Comment by CyberDildonics
3 hours ago
I was excusing the difference in overhead caused by making the lock more flexible
What are the two functions you're comparing and what is the actual difference in overhead that you're talking about?
a lock that can be shared between processes versus a lock that can't be.
This is a dramatic black and white difference, these would be used for two different things. In that case it's apple and oranges, one would be for interprocess communication and one wouldn't.
the difference between those two lock styles shouldn't be more than about a microsecond,
What are you basing this on? Do you have an examples or benchmarks of the actual calls and their timings?
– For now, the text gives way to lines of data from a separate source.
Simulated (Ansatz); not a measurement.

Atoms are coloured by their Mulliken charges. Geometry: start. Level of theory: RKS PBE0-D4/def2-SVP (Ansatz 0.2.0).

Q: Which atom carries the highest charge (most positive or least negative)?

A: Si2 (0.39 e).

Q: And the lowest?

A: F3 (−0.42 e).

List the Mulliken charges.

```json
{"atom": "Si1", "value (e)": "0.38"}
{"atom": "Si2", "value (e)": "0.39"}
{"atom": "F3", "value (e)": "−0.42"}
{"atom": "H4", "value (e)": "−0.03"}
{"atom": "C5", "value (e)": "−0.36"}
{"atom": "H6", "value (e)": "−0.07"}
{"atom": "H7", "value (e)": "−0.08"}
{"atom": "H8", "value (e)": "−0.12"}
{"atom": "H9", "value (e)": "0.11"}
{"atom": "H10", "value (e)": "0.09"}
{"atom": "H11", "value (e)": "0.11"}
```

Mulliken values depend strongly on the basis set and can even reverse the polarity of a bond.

fine for a lock that's only used 100 times a second.
Again, latency isn't about how many times something is called per second. That would matter for throughput.
> What are the two functions you're comparing
Go ask this comment, because I'm continuing their comparison: https://news.ycombinator.com/item?id=48125795
> In that case it's apple and oranges, one would be for interprocess communication and one wouldn't.
The whole point of the complaint was wtallis claiming the inter-process-capable lock was being used for locks that don't need it! That's the foundation of this conversation!
> What are you basing this on?
Basic coding knowledge and an assumption of competency. There's no good reason for it to slow down more than that when it's used the same way. If you have a reason go ahead and tell me.
> Again, latency isn't about how many times something is called per second. That would matter for throughput.
I addressed both.
The extra latency for using an overly capable lock should be negligible. That's not the problem anyone is worried about.